FIIs snub, LIC bails out NMDC3 min read . Updated: 13 Mar 2010, 01:00 AM IST
FIIs snub, LIC bails out NMDC
FIIs snub, LIC bails out NMDC
Mumbai: State-owned insurer and India’s largest institutional investor Life Insurance Corporation of India (LIC) came to the rescue of the follow-on public offer (FPO) of NMDC Ltd. Foreign institutional investors (FIIs), mutual funds, banks and retail investors mostly stayed away from the government’s largest divestment issue this year, which closed on Friday.
Almost two-thirds of the issue was subscribed by LIC, which has been bailing out the government’s recent divestments. Overall, the issue was 1.25 times subscribed.
“We have not seen as many FIIs in NMDC as in the REC (Rural Electrification Corp. Ltd) issue," Sumit Bose, secretary, divestment ministry, told Mint.
While at least 50 institutional investors participated in the issue, LIC alone placed bids for shares worth Rs8,000 crore.
Market intermediaries are not excited by the idea of LIC coming to the rescue of the divestment of a public sector unit.
“Ultimately government is moving money from one pocket to another," said V.R. Srinivasan, director at Brics Securities Ltd. “They cannot allow it to fail as it may be a loss of face."
He blamed poor marketing and the high price for the lukewarm investor response. “They could have priced it cheap like Maruti (Suzuki India Ltd) and won over investors’ confidence," Srinivasan added.

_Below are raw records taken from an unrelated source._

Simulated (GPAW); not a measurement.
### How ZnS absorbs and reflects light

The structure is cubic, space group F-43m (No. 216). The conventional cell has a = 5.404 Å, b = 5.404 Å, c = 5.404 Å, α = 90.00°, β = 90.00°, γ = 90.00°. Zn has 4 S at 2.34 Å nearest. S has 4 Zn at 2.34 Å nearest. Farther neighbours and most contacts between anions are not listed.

An investment banker involved in the divestment process said the NMDC offer should have been cheaper. “The NMDC issue would have attracted many retail investors if it were priced below Rs260 a share. In the coming days, the government has to price the issues cheaper to attract retail investors," he said.
According to him, after the listing of the new shares, retail shareholders will dump them, dragging the share price down. NMDC shares rose marginally by 0.65% to close at Rs362.70 apiece on the Bombay Stock Exchange on Friday.
The price band for the issue was Rs300-350 and LIC bid at the lower end. The cut-off price and allotment of shares will be decided on Sunday at a meeting of the empowered group of ministers.
Retail investors will be offered shares at a 5% discount to the cut-off price. As against 115.6 million shares reserved for retail investors, bids were received for just 25.25 million, recording a bare 0.22 times subscription.
Against nearly 165.2 million shares reserved for qualified institutional buyers, including domestic institutions and FIIs, bids were received for 377.5 million shares—a 2.28 times subscription. Most of the bids came at the lower end of the price band. At least 412.5 million shares received bids at Rs300, while around 58.36 million bids came in at Rs301, according to data posted by the stock exchanges.
NMDC is the third public sector company to sell shares under the government’s divestment programme since January. While the first two public issues of NTPC Ltd and REC followed the newly introduced French auction route to raise around Rs12,000 crore, the government opted for the traditional book-building route for NMDC. The issue offered nearly 332.2 million shares to pare the government stake from 98.38% to 90%.
The book-building process, typically used during initial public offerings (IPOs), is one of the most commonly used methods of price discovery. In this, investors are allowed to bid in a price band with a 20% variation and the final price is determined only after the closure of the bidding. Bids are collected during the issue period at various prices within the band. The final issue price is determined based on the price that receives maximum investor support.
Apart from LIC, some of the mutual funds and public sector banks, including State Bank of India, Punjab National Bank and Canara Bank, participated in the issue. FIIs, including Wellington Financial Lp, Mathews Asia Funds, and Norges Bank, bid for small quantities of shares, said a person familiar with the development.
Assuming that the NMDC issue is priced at the lower end of the band, the government will miss its Rs25,958 crore target for divestment in the current fiscal by about Rs2,000 crore.
The government plans to raise Rs40,000 crore in next fiscal and this is expected to partially help it reduce the fiscal deficit from 6.9% this year to 5.5% next year.
Retail investors haven’t been drawn to the divestments thus far. In the NTPC issue, the retail subscription was merely 0.16 times and in the REC issue it was 0.3 times.
With the NMDC issue, the ongoing divestment programme for the current fiscal year has been completed. Satluj Jal Vidyut Nigam Ltd is expected to hit the market with its IPO in April, kicking off the government’s disinvestment programme for the next year during which it plans to raise nearly Rs1,200 crore. Investment bankers and brokers said the government must price the forthcoming issues cheaper if it wants to attract investors. Otherwise, LIC will have to repeat its rescue act.